Good job there’s been nothing more pressing or current we could have been talking about. That said, Churchill is far from the only topic up for debate on GMB, Morgan has also set social media alight with highly reductive discussions about race, gender, the national anthem (a personal favourite), Donald Trump and more.

He places himself firmly in the position of the every man, as a defender of good sense and right-headedness in a society becoming increasingly shrill, unreasonable and petty

Though he’s supposedly there as the moderator, with guests brought in to represent either viewpoint, Morgan more often than not leans heavily toward one side. Usually, this pits him against progressivism and “left-wing thought”, but to his credit he is not entirely partisan: he made a feeble attempt at holding Tommy Robinson to account last year and has also had on big-game hunters and US gun proponents to make him, by contrast, look like an almost agreeable human being.

The idea, regardless of the actual issue up for discussion, is that he places himself firmly in the position of the every man, as a defender of good sense and right-headedness in a society becoming increasingly shrill, unreasonable and petty. I imagine that’s what he tells himself, anyway.

Now honestly, if I knew nothing of GMB and someone told me more-or-less every morning on one of our main TV channels we have discussions and debates about controversial issues with proponents of wildly opposing views putting forward their cases to an audience of millions, I’d be like, “Sweet, sounds useful.” If we actually had a forum for people to put forward interesting and controversial viewpoints where they were given the space to explain them before an opponent was offered the same right, then great.

What is the purpose of this type of shithousery?

But what it actually is, almost without exception, is a dumbed-down slanging match, where a disingenuous point is not debated but shouted around, with no room for nuance, actual discussion or even, often, facts. It’s not a good-faith debate between people who, even if they’ve no intention of coming round to the opposing point of view, have at least an interest in understanding it. It’s the pub-bores idea of a debate: say your piece loudly and ignore everything else.

If the purpose of actual debate is to try to reach understanding and broaden our ability to empathise with other viewpoints, then what is the purpose of this type of shithousery?

Its goal, clearly, is to stoke controversy and simply watch as views and clicks and comments become ad revenues. But its purpose?

In Orwell’s classic dystopian novel, 1984, the Two Minutes Hate is a daily ritual in which the members of a highly-repressed society gather in front of a screen to scream obscenities and indulge in some blind rage, ostensibly aimed at whoever Big Brother wishes to present as its — and therefore society’s — enemy.

The purpose of the Two Minutes Hate in Orwell’s world is not necessarily to get people to hate specific figures — though this is one effect — but to make those involved forget, just for a few minutes, that the world they inhabit has turned to hot fiery shit all around them and the people in charge are responsible for basically all of it. Sound familiar?

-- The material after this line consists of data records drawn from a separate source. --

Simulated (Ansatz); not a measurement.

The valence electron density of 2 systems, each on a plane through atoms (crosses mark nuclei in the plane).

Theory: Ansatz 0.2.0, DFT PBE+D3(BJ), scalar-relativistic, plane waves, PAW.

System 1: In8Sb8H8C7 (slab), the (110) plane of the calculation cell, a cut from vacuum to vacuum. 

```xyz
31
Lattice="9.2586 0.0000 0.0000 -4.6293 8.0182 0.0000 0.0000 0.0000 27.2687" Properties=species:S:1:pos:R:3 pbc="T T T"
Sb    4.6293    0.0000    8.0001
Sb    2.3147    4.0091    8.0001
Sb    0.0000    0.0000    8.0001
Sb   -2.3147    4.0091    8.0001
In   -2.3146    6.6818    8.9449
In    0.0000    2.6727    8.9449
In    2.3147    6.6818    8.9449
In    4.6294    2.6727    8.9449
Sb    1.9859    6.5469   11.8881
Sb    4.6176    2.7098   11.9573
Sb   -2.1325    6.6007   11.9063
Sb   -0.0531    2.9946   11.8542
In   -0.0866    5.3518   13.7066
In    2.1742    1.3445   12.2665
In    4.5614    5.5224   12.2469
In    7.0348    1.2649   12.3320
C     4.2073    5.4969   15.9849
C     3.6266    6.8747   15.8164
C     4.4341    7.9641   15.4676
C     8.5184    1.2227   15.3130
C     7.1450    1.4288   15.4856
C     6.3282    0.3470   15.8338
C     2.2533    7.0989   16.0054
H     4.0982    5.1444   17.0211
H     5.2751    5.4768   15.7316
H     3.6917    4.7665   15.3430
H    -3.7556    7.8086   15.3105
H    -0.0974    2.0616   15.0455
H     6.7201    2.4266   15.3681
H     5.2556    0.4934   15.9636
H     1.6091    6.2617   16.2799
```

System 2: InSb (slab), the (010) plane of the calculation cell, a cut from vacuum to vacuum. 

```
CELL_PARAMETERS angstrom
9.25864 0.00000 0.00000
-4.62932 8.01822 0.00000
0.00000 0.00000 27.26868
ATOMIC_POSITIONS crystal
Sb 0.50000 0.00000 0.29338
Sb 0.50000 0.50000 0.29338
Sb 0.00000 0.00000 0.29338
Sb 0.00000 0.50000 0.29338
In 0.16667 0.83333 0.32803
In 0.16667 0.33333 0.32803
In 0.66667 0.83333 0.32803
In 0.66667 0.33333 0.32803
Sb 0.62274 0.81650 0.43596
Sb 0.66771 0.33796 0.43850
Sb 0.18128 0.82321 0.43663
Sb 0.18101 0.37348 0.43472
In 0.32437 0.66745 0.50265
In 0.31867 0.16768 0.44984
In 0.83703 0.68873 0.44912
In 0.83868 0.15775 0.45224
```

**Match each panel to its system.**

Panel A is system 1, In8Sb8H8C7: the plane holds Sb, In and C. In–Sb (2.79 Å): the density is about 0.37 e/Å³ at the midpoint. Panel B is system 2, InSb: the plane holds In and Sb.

The idea is everyone’s hate is directed the same way, but clearly that isn’t always the case, as the book’s protagonist Winston Smith expunges his feelings of hatred during the two minutes not toward the enemies of Big Brother but to the party itself. This actually doesn’t matter, ultimately, because as long as everyone’s totally consumed by mindless hate, they’re not thinking critically about their situation.

Every time you tweet Piers Morgan, whether you’re saying he’s dead right or saying he’s a cunt, you help his career

In the same sense, when GMB presents us with one of its culture-war-inducing debates, two camps emerge, both vehemently opposed to each other. These sides become temporarily consumed by what is almost always an ultimately pointless debate, which benefits nobody except GMB and, in a grander sense, the people in the world who you actually should be angry at.

Whereas anger can be righteous and bring about worthwhile change, in this context it is useless and debilitating in that it is driven down a complete dead end.

Essentially what this boils down to is the reality that every time you tweet Piers Morgan, whether you’re saying he’s dead right or saying he’s a cunt, you help his career and, in the process, you condemn us all to more of this mindless, pointless bullshit. But unfortunately, you (and I) will continue to do it anyway.

Because, to quote Orwell: “The horrible thing about the Two Minutes Hate was not that one was obliged to act a part, but, on the contrary, that it was impossible to avoid joining in.”